I tested by sorting the same lists with 2, 4, 6, ... 1998 elements (tested on the PC, I might test on calc later just to get a feeling for the real timings). In the tests, I added significant overhead to the comparison, to make it similar to our use case.

Results were:

Fully random case:
Binary insertion: 2.01 sec
Shell sort: 2.12 sec
Quicksort: 1.83 sec

Reversed list:
Binary insertion: 0.56 sec
Shell sort: 1.67 sec
Quicksort: 2.28 sec

90% sorted, 10% random:
Binary insertion: 1.91 sec
Shell sort: 2.02 sec
Quicksort: 2.17 sec

So in the end, binary sort beats shell sort (point for Werner, good call there).
The fully random test is a best-case for quicksort, but it only outruns binary insertion by 10%. Binary insertion shines on fully reversed lists, and both shell sort and binary sort can beat quicksort with almost sorted or reversed lists.
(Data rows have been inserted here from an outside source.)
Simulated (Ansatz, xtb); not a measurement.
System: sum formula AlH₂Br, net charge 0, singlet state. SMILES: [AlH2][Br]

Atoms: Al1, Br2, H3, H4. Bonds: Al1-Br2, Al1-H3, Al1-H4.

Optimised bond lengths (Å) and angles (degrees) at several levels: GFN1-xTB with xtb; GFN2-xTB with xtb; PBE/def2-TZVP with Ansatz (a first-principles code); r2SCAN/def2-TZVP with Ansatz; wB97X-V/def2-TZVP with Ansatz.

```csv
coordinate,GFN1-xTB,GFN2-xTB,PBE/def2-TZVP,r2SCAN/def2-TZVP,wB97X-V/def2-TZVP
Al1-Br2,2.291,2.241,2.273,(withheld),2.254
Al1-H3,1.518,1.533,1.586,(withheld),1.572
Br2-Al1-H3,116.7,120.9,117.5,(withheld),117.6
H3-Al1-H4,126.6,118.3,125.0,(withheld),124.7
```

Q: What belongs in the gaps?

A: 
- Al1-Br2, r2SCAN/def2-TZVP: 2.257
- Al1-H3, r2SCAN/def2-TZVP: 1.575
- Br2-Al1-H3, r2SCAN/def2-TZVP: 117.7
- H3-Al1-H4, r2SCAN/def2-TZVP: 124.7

So in the end, I think binary insertion is the method we'll use, since it's consistently fast, versus a quicksort that can fall down.

For the record:
I tuned each algorithm as follows:
  • Shell sort: Nothing that could be improved.
  • Binary sort: Once the position is found, memory is moved as a block using memmove(), rather than moving item by item in a loop. This increased the speed by a small percent, since memmove may use optimized CPU instructions (it may use SIMD on x86, and on ARM it uses STM/LDM). Still need to investigate what's the ideal threshold to switch from item-by-item loop to a memmove call due to the overhead of making the call.
  • Quicksort: Pivot: Tried using the center element and the median of 3. Didn't see any difference in speed on the cases I was evaluating. In the end I left the median of 3.
    Recursion: Non-recursive with a local stack for up to 2^32 elements.
    Fall-back: For small lists falls back to plain insertion, I tuned the threshold until I found optimum value, which was between 6 and 8.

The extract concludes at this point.